David Kanaga’s Dog Opera – An Excerpt from Unwinnable Monthly 90
The following is an excerpt from Unwinnable Monthly Ninety. If you enjoy what you read, please consider purchasing the issue or subscribing.
At a Game Developers Conference many years ago, I wanted to interview Ed Key, the developer of Proteus, about the emerging genre of ‘walking simulators’ and what his game was trying to do. He came to the interview with this other guy in tow that I didn’t know. Ed introduced him to me as David Kanaga. He was responsible for Proteus’s audio, an aspect that is fundamental to the experience it produces.
David Kanaga is one of videogames best kept secrets. A composer, designer and philosopher (my words, not his), his name appears second on a range of important indie titles: Proteus, Dyad, Panoramical. For years, on his blog Wombflash Forest, he has written dense but beautiful essays and notes that fundamentally challenge how we think about videogames on an ontological level (I summarized some of them here). His 2014 self-published book dives deep into metaphysical ideas of ‘fractals’ through the iPad app Infinite Sketchpad. His music is otherworldly (sorry, I’m not much of a music critic).His video presentation at the 2014 Independent Games Festival on Music Object, Substance, Organism has to be seen to be believed. Words I would use to describe Kanaga’s oeuvre: dense, eclectic, challenging, material, important.
I’ve caught up with Kanaga several times over the years and always find what he has to say about his work, whatever its current focus, to be endlessly fascinating. Earlier this year, Kanaga released his first solo videogame, Oikospiel Book 1 (although he would probably disagree with me calling it a ‘solo’ project). Kanaga trawled the Asset Store for the game engine Unity, picking and choosing 3D assets made by a wide range of different people for different projects, chucking them all into this rich tapestry of a game exploring issues such as ecology, economy, labor rights, animal rights, energy and, really, existence itself. Like all of Kanaga’s work, it is dense, rife with semiotic meaning, and pulling your senses in a dozen different directions while still feeling like there is some underlying aesthetic consistency that you just haven’t grasped yet. It’s also large – ‘operatic’ in both genre and scale.

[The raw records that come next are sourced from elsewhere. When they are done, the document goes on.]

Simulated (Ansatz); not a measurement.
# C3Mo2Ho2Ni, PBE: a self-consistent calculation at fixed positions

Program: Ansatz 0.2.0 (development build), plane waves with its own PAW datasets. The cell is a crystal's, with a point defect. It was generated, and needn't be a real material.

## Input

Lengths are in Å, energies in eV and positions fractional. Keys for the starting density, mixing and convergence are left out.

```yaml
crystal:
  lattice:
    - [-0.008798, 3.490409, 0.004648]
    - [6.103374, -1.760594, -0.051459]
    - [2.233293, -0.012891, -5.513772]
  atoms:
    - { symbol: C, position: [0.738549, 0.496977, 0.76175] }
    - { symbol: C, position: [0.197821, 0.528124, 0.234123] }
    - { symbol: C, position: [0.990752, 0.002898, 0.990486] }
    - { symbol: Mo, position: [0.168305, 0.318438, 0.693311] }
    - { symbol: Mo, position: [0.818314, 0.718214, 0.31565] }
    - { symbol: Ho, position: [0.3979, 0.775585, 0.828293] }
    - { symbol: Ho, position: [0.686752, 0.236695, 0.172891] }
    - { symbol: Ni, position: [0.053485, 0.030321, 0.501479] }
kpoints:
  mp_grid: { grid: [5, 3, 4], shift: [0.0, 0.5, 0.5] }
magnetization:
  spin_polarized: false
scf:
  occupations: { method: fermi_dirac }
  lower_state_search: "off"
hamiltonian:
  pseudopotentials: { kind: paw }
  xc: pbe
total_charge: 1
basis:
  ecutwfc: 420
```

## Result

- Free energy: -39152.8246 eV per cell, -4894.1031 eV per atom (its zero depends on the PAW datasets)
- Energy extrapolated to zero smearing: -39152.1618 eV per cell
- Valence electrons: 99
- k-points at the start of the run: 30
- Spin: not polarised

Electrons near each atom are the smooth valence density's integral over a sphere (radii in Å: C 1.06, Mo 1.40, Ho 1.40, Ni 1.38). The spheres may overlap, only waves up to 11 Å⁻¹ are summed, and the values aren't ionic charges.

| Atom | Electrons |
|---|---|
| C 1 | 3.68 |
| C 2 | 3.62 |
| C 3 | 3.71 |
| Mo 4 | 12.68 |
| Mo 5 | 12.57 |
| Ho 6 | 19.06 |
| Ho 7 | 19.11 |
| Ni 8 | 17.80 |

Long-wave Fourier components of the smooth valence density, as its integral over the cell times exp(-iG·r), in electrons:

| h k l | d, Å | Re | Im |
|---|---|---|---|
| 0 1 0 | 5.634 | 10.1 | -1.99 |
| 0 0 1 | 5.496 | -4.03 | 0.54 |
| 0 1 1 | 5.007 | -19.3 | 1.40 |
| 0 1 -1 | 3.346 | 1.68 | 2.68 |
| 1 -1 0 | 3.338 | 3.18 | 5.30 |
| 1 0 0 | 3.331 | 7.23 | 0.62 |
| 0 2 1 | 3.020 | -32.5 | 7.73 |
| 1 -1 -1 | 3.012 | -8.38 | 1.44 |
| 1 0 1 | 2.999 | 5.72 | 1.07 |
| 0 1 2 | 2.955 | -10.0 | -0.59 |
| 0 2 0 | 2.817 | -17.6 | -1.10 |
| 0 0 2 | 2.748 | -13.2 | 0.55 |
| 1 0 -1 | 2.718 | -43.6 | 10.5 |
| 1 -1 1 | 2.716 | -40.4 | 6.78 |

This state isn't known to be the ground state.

As an avid follower of Kanaga’s work, I wanted to talk to him about this project. We caught up for lunch in a park on the first day of this year’s Game Developer’s Conference, and Kanaga was kind enough to let me record the chat for prosperity. I present it here with minimal editing, for to mould Kanaga’s words into any sort of straight, linear coherency feels like a violence to just what Kanaga offers the all-too-safe discourse that surrounds videogames. Two days after this interview, Oikospiel Book 1 would go on to win the 2017 Independent Games Festival Awards Nuovo Award.
So how do you pronounce your game? Oke-spiel? Ooko-spiel?
Oik-e-spiel? Though recently I’ve started to think it should be pronounced eco-spiel.
I’m just going to sound really ignorant here. Is it a made up word? Is it German?
It’s a portmanteau. Oikos is the Greek word for ‘household’ and also the root of eco for ‘economy’ and ‘ecology’. And spiel is German for play, and also ‘singspiel’ is an operatic genre in German.
That was a far more interesting answer for how you pronounce your game name than I was hoping for…I’m curious about the relationship between this and your writing on the relationship between music and videogames. Do you see it as one big related project? Or totally different?
It definitely feels related. I think a lot of the energy I put into that is also put into this. Sometimes I sit down and have an idea I want to write and I can’t write it anymore. I would like to get back to that headspace of writing but it feels so different, too. I was emerged in this rationalist headspace, almost. But a lot of the scaffolding is here. When I talk about words like the Oikospiel, all these words build a sort of pseudo-rationalist infrastructure that the game is built on. Or that the game is a shadow of. I don’t know which one. Working on it very much felt irrationalist. But it’s like the Jungian shadow. The consciousness or whatever. Taking all these things that I was excited about in a rationalist sense and both exploring those but also trying to just dive into the dark underbelly that’s been forgotten. Maybe that’s what I’m doing?
Why dogs? What’s the significance of dogs? You just like dogs?
I definitely like dogs. I remember playing with the Unity landscape tools and feeling that I really wanted to have dogs running around on it. Like, a pack of dogs. So it was an intuitive idea at first. And then I found the dog park, which was like $60 on the Asset Store. So I got that. I hope you’re students . . . I really like the idea that these are all assets that other people have made in games.
I tell my students to use the Asset Store all the time. Make a game in a week. Go to the Asset Store, just grab some buildings. Don’t bother getting your own models. Just use stuff to make stuff.
I think of it as like the Hollywood studio system. Like, oh yeah, there’s those star dogs I’ve seen before in those other games. Anyway, the two things that are formally relevant about dogs are, one, they are domesticated animals. So they are like household animals and oikos means household. But also dogs as like a bridge to the general animal world feels pretty potent because we can relate to them but also they are like wolves. And also they have a rich breed diversity. I think that represents nicely this idea that here is a game you could just put anything into. You could put finance derivatives in or turbo tax or whatever. Basically that is the idea of a game that could accommodate as diverse a range forms as possible, and dogs seem to be a pretty good species representation of that.
And they’re good boys.
Some of them! I have this scar on my finger. About four months after starting work on my game I pet a dog foolishly because I thought they were all good boys and it nipped at my finger. It looked like a flayed hot dog. The game came right to mind (laughs).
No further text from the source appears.